Question: Why does computation time remain consistent across chunks in chunked-prefill despite linearly growing attention complexity?
Context:
I’m profiling vLLM’s chunked-prefill
optimization for long sequences (e.g., 8k tokens split into 4×2k chunks). Profiling shows near-identical computation time per chunk, but theoretically, attention complexity for later chunks (e.g., chunk 3) should grow linearly as they attend to all preceding KV history (chunks 0→3).
Below is my profiler screenshot for a 12k-token sequence processed via chunked-prefill with 6 chunks of 2048 tokens each
Key Observations:
-
Uniform chunk latency:
- Chunks 0→3 each take ~X ms (profiler data), despite chunk 3 requiring attention over 8k tokens.
- This contradicts the expected $O(n^2)$ attention cost growth for later chunks.
-
KV Cache behavior confirmed:
- Prefix caching is disabled; each chunk computes full attention over all prior KV.
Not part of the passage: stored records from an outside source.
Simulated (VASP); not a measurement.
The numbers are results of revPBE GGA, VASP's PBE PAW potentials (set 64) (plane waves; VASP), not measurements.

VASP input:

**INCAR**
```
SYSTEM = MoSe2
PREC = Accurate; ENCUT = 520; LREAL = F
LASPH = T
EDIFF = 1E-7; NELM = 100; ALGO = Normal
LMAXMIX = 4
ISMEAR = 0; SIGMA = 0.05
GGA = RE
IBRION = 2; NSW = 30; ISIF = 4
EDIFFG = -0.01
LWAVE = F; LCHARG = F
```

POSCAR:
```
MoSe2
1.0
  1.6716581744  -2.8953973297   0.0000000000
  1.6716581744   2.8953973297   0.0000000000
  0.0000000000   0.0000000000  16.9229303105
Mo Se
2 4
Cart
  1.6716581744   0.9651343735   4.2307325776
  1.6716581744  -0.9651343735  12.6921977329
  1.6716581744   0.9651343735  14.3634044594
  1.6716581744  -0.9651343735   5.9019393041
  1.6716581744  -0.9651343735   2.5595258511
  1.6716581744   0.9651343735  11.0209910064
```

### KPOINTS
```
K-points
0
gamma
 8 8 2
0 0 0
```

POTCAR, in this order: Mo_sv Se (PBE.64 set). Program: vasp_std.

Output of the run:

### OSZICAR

- PagedAttention ensures global attention coverage (chunk 3 attends to chunks 0→3).
Suspected Optimizations:
I hypothesize vLLM mitigates latency growth via:
- Hardware-level parallelism: GPU tensor cores optimize large matrix multiplications ($Q \times K^T$), masking compute growth.
- Memory access optimization: PagedAttention’s contiguous block loading minimizes HBM latency for historical KV fetches.
- Compute-I/O overlap: Async prefetching of historical KV blocks during current chunk computation.
Core Question:
How does vLLM achieve constant-time chunk computation while maintaining mathematical equivalence to full-sequence attention? Specifically:
- Does vLLM implicitly limit attention scope (e.g., windowed attention)? [My tests confirm full attention.]
- Are there kernel-level optimizations (e.g., fused ops) that amortize linear complexity growth?
- Is the consistency an artifact of profiler measurement (e.g., batched execution masking latency)?